It's really basic stuff like incorrect dates or measurements. Two in particular that I recall off the top of my head was his video about the book Die Hard was based off, and he gets the dates mixed up like saying it was written in the 60's when it was written in the 70's or something (I forget where exactly he fumbled, but I remember being puzzled by it and people in the comments pointed it out). He also did a biography about Napoleon Bonaparte where he perpetuated the myth of him being short and gave his incorrect height.
 
he tends to leave out important bits of information, or frames things in a very specific way. He delivers his videos in a very direct, matter-of-fact way which gives the impression of cool objectivity, when really he's fairly biased.
this is textbook media propaganda techniques. TV news and documentaries use this exact same pattern for their indoctrination.
 
No different than wikipedia or most modern globohomo outlets set on revisionism duty. It's the flavor of the century.

Unsubtle.jpg
 
Knowing Better. At least with his recent video.

Here’s Actual Justice Warrior’s response to the video

Shame, since Knowing Better shat on Adam Ruins Everything with that Columbus Video

It's hard not to find a pop culture history channel without a liberal bias, since creative content makers are more likely to be left wing. (Right wing people go out and work actual jobs for a living.)
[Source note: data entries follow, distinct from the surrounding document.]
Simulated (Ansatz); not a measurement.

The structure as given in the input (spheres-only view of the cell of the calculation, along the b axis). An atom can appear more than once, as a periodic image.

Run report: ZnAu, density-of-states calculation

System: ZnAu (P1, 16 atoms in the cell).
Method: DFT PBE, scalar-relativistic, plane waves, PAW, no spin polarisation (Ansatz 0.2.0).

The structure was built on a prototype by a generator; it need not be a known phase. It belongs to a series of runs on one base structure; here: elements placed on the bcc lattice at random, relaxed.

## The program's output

Plainly Difficult covers a lot of disasters with his video channel and sometimes he goes into depth about them quite a bit, but I've caught him skimming wikipedia once in awhile.
 
Crash Course

John Green talks about history from a Eurocentric view while shitting on white people and praising all other cultures. He tries to make History "cool" and down with the kids while ignoring crucial events that might make interfere with the narrative. His video on the Haitian Revolution is something to behold.